A Day in the Life of an Aerospace Engineer

“We have a successful burn,” announced Flight Director Jeff Radigan at the conclusion of our simulation last week.

My name is Victor Yu, and I work as an Aerospace Engineer at NASA’s Johnson Space Center in Houston, TX, specializing in Mission Design and Trajectory Analysis. After earning my Master’s degree in Mechanical Engineering from Binghamton University in the Fall of 2020, I was directly hired by NASA to support the Artemis program, following the completion of my internship rotation.

In my role as an aerospace engineer, I primarily engage in software development. Aerospace engineering encompasses a wide range of disciplines, including fluid dynamics, structural mechanics, and thermodynamics. My focus is on astrodynamics, which involves applying celestial mechanics to solve practical problems related to spacecraft motion.

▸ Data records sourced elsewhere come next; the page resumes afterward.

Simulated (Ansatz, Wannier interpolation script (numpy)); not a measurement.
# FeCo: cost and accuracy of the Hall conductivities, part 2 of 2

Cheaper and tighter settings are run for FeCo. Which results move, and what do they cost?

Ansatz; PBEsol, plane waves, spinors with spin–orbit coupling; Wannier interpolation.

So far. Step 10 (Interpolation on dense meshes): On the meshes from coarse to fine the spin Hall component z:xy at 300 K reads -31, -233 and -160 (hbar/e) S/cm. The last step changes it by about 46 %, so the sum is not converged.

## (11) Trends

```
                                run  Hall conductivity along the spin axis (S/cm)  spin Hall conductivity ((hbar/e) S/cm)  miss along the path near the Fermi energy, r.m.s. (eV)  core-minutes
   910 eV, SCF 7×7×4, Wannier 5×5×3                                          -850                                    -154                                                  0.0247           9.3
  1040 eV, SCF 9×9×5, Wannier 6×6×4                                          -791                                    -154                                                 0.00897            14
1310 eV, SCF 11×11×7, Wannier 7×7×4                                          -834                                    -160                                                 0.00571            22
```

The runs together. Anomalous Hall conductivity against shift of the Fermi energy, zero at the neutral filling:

At NASA, I am chiefly responsible for trajectory development for the Artemis II mission, the first crewed mission to the Moon since the Apollo era. Mission design involves not only planning the nominal mission but also preparing for off-nominal scenarios. For example, I lead the development of the Trans-Lunar Injection (TLI) abort missions. This entails designing and optimizing thousands of trajectories to ensure the crew can safely return to Earth in the event of an anomaly during the TLI burn, while adhering to flight rule constraints. This process requires evaluating multiple launch epochs in minute-by-minute windows, resulting in hundreds of thousands of potential scenarios.

To achieve this, we utilize an in-house trajectory optimization software called Copernicus. Manually generating these trajectories would be impractical, so we develop automated processes to handle this task. Consequently, a significant portion of my work involves writing Python scripts to interface with Copernicus, running thousands of cases, and post-processing the results. Ultimately, we generate a comprehensive set of abort mission scenarios covering various launch days and windows.

In addition to my engineering duties, I also participate in on-console work. NASA Johnson Space Center is divided into engineering and flight operations, with my role falling under the former. On-console, we are known as TARGO (Trajectory Analysis, RetarGeting, and Optimization Officer), supporting our flight operations counterparts, the FDO (Flight Dynamics Officer). The FDOs execute the burns and communicate in mission control, while we TARGOs provide them with engineering support and data to ensure the trajectory is accurate.

This aspect of my job involves conducting numerous real-time simulation operations to prepare for actual flights. The phrase “we have a successful burn,” whether referring to a nominal burn or an abort burn, is always gratifying to hear at the end of these sims.

Although my work at NASA is heavily focused on astrodynamics, which was not a specific offering at Binghamton University, the education I received there laid a crucial foundation for my career. While much of my expertise has been honed on the job, the fundamental principles of Newtonian physics that I learned during my studies have been invaluable. Everything in engineering boils down to the very fundamentals, and this is why I would like to take this opportunity to acknowledge Professor Zaychik for imparting these fundamental concepts early in my college career.

Working at NASA is a dream come true, allowing me to contribute to groundbreaking missions that push the boundaries of human space exploration. Each day presents new challenges and opportunities to learn, making it an incredibly fulfilling career. I am proud to be part of the Artemis program and excited about what the future holds for space travel and exploration.

Ad Astra,
Victor Yu